Experience

Center for Character Excellence

Living the Good Life

The formation of a Culver student’s character is woven into the fabric of how he or she negotiates the world. By paying more attention to the nuances of what living the “good life” looks like in the classroom, living unit, athletic field, and stage; our students, faculty and staff collaborate to be the best they can be – individually and collectively.

Read more about character strengths and positive emotions below. 

Positive Psychology at Culver

In Academics

The Humanities classroom is a natural home for examining the character of individuals and groups in literature and history. The Center works with the various grade levels of Culver's Humanities department.

In Athletics

As part of Culver's mission, we agree that proper attention to the benefits of wellness behavior and athletic participation is influenced by a student's character, both performance and relational traits. Performance and relational character are not mutually exclusive.

Tom Lickona and Matt Davidson, authors of Smart and Good Schools, suggest that performance character focuses on the diligence, perseverance, and self-discipline necessary to a commitment to academic, athletic, and other areas of excellence. They claim that moral or relational character embodies the traits of integrity, justice, caring, and respect.

In Our Student Leaders

The Center provides active support for Culver Military Academy and Culver Girl's Academy unique leadership programs.

CMA takes a “Strengths Based-Approach” to officer training while CGA uses Positive Psychology for leadership training.

In Our Faculty

Over the past three summers, 63 faculty members participated in a three-day intensive seminar entitled “Building Strengths and Resilience at Culver.”

"I have been given license to use my strengths, and guidance to use them wisely without exaggeration . . . to attain higher goals." - Culver Academies Leadership Education Instructor

Faculty participants have learned

  • Ways to broaden and build position emotion in themselves and their students
  • Strategies they can use their strengths to be more optimistic and resilient;
  • Relationship-building approaches for building high quality connections at school.

Faculty and staff participants identified their own and student "signature" strengths, such as hope, wisdom, creativity, future mindedness, courage, responsibility and perseverance. They developed strategies to foster a strengths-based approach in the classroom, living unit, visual and performing arts and athletic arenas in the areas of motivation, optimism, resilience and savoring.

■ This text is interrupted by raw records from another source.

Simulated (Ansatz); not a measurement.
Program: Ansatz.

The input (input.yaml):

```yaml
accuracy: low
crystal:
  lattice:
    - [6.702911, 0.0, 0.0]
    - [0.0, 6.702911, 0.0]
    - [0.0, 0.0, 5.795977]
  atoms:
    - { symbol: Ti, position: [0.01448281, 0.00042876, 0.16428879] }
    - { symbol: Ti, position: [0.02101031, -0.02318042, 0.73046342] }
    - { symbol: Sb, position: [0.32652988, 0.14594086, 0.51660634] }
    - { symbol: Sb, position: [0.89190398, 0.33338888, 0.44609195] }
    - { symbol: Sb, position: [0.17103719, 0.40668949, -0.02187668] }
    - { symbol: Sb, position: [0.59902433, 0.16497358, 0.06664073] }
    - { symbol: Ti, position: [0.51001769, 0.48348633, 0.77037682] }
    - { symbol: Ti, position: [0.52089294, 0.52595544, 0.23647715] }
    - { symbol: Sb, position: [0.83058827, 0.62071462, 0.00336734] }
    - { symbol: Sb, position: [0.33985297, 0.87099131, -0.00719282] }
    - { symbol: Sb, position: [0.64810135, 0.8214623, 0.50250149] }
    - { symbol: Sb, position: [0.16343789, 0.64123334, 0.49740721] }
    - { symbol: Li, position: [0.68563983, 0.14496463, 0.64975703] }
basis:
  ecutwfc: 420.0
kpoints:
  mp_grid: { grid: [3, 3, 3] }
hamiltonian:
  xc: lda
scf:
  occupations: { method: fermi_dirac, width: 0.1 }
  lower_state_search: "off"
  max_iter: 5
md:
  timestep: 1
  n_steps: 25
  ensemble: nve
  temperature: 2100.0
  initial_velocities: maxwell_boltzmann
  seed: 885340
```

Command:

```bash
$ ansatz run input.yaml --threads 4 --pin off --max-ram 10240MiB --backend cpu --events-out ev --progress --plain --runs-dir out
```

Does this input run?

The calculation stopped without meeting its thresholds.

By learning about character strengths and ways to build and apply them, teachers can be guided to acknowledge, own, and apply their own strengths, to value their authentic selves, and to increase both their collective and self-efficacy.

In Other Schools & Organizations

The Center for Character Excellence has engaged with a variety of independent schools to assist making their character-based mission come alive. Several schools have sent teams of faculty/administrators for training at Culver, while Center staff has visited a number of schools.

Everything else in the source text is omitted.